01-21-2018 10:28 PM
I am a graduate student, and I was recently looking for an article on how to implement image processing with an FPGA. I searched for some English articles in the electronic journal, and read one or two articles, but these articles did not involve too much in terms of FPGA image processing. Is there any information in this regard? Can you share it with me? Thank you very much for your reply.
01-21-2018 10:37 PM
01-21-2018 10:37 PM
01-22-2018 12:21 AM
01-22-2018 02:47 AM
The normal approach to template matching in HLS would be to store your template in block RAM, written over AXI Lite (or read from system RAM by an AXI Master). Then you stream the main image in and compare it to the on-chip template.
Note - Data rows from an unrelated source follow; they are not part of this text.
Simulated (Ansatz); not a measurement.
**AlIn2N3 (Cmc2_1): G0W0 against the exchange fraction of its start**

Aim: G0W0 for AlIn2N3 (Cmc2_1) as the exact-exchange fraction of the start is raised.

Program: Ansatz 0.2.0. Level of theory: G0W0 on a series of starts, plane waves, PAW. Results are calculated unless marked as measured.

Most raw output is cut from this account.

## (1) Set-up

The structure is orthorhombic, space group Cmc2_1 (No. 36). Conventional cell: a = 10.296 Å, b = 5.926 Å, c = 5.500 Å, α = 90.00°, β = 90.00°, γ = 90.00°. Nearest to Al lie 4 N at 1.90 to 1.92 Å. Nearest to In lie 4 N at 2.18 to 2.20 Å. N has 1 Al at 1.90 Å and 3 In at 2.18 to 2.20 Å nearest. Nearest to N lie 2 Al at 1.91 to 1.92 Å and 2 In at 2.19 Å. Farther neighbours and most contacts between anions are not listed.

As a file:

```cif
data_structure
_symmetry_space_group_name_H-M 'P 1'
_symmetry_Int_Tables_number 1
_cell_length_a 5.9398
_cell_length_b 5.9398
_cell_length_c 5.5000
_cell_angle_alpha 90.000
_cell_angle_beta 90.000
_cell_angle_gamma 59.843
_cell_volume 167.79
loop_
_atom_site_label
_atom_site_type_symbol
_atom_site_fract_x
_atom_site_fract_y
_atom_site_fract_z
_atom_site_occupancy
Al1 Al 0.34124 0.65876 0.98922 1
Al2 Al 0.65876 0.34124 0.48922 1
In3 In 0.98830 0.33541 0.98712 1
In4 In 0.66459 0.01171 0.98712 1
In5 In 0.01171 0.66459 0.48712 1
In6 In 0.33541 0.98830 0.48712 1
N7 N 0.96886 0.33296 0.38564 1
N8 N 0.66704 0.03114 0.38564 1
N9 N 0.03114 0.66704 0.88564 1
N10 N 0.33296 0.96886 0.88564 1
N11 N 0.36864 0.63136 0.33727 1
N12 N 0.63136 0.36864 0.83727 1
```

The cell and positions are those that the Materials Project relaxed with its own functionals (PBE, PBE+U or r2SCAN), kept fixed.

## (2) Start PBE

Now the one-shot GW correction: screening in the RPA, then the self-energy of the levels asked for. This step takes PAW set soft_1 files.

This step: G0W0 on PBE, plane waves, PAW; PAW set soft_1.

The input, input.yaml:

If the template is very large then you might have to pull it in from external RAM too. This is not a nice solution, but it's about the best option available.
01-22-2018 10:37 PM
01-23-2018 02:35 AM
I've done it that way, but I've actually had more success with a rather simpler approach: just buffer enough lines of the image to do a full comparison. If your template is (for example) 20x20 pixels, you'll have to buffer 20 image lines. Then on each cycle you just apply the matching operation (whatever method you choose to use; NCC, SAD, etc). I used this method because for me it was easier to write and more space efficient (with 8-bit greyscale images it's cheaper to store extra pixels than to store all your in-progress convolution/correlation sums). However, it turns out that HLS is very good at optimizing this operation, and so it also turned out to be both small (in terms of hardware) and fast (I think the claimed top speed was something like 400MHz on a 7-series chip).
Using your method, where you get one line of the image at a time, you have to store the in-progress correlation sums. For a sample application (10x10 template, SAD, 8-bit greyscale image) the correlation sum is a signed 16-bit value (each pixel is 8-bit minus 8-bit to give 9-bit signed, and summing a 10x10 array adds 7 bits). Then you have to store 10 rows of this, although each row can potentially be only 630 pixels long if you ignore incomplete correlations. 10*630*16-bit is a much more expensive RAM than 10*640*8-bit.
01-24-2018 01:07 AM
As you said, my idea is to load only a few lines of image data, which would come at a greater cost. In order to realize this idea, I must figure out the following aspects:
1. How data come in, how much FPGA resources will be used.
2. As a result of template and a few lines of image data matching operation, will continue to get the result of convolution and these results should be cached in a container.
What I want to know more is the use of resources in the FPGA.